I have a directory that has many HTML files in it. Many of these files link to other files. In some cases, I have the href created before I have created the file that the href points to. In other cases, the href will be to an external web site, and the owner of that site will remove or rename the file.
I am looking for a program that will go through a bunch of files, for each file, create a list of hrefs, and the for each href, verify that it does not 404. I can write such a program in python using beautiful soup, but I want to ask if such a program already exists. I cannot believe that nobody has written such a program. I can believe that I am an incompetent searcher.
I have tried https://app.hreflang.org/. That's the wrong tool for this problem.
Fetch all href link using selenium in python assumes that my content is on a website. I want to test before I publish. I found How to save all files associated with a website? but that reference itself is broken (which is a little meta, but I digress). From what I read in its documentation, scrapy is also looking for pages on a web server. Octoparse I think has the same limitation.

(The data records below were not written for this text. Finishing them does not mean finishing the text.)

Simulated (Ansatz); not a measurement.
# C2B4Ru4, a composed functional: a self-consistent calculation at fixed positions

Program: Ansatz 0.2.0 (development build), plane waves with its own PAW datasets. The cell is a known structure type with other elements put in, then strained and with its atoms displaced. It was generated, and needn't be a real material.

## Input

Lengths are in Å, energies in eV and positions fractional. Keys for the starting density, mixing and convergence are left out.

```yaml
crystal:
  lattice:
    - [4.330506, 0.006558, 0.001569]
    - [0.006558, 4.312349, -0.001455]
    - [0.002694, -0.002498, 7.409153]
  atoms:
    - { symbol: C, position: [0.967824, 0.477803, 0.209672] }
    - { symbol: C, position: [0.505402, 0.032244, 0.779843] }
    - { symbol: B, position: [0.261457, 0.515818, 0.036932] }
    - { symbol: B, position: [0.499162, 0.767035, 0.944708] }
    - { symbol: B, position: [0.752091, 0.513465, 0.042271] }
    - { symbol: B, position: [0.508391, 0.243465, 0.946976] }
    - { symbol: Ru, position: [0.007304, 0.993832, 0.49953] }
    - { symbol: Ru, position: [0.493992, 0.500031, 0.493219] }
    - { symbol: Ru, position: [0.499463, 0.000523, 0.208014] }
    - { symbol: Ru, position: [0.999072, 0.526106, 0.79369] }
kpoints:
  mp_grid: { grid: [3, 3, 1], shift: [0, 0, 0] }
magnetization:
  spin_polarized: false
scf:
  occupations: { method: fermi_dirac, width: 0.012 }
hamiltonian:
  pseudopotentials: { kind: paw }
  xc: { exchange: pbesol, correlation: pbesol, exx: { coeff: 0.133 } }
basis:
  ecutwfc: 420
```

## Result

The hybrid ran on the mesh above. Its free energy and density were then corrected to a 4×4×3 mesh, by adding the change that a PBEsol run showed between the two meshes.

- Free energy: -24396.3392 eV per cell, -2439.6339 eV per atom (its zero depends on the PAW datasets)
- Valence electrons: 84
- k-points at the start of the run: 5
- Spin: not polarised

This should be easy to do. I start with any HTML page in that directory and explore it using python and beautiful soup. I add the href to the page as a key in a dictionary, and all of the hrefs on that page go to a list which is the value of that key. Then, I start iterating through that list. If a page in that list is already present in the dictionary, then this page has been scanned and may be ignored. At the end, if there is an HTML file in the directory that does not appear in the dictionary, then the file has no references to it. If there is a reference to a local file and that file does not exist, then it is a broken link. If there is a reference to an external page and it generates a 4xx error, then that link is broken. 5xx errors are a different problems and 301 and 302 returns should be handled as appropriate. This should be easy, which is why I am convinced that I am incompetent at searching.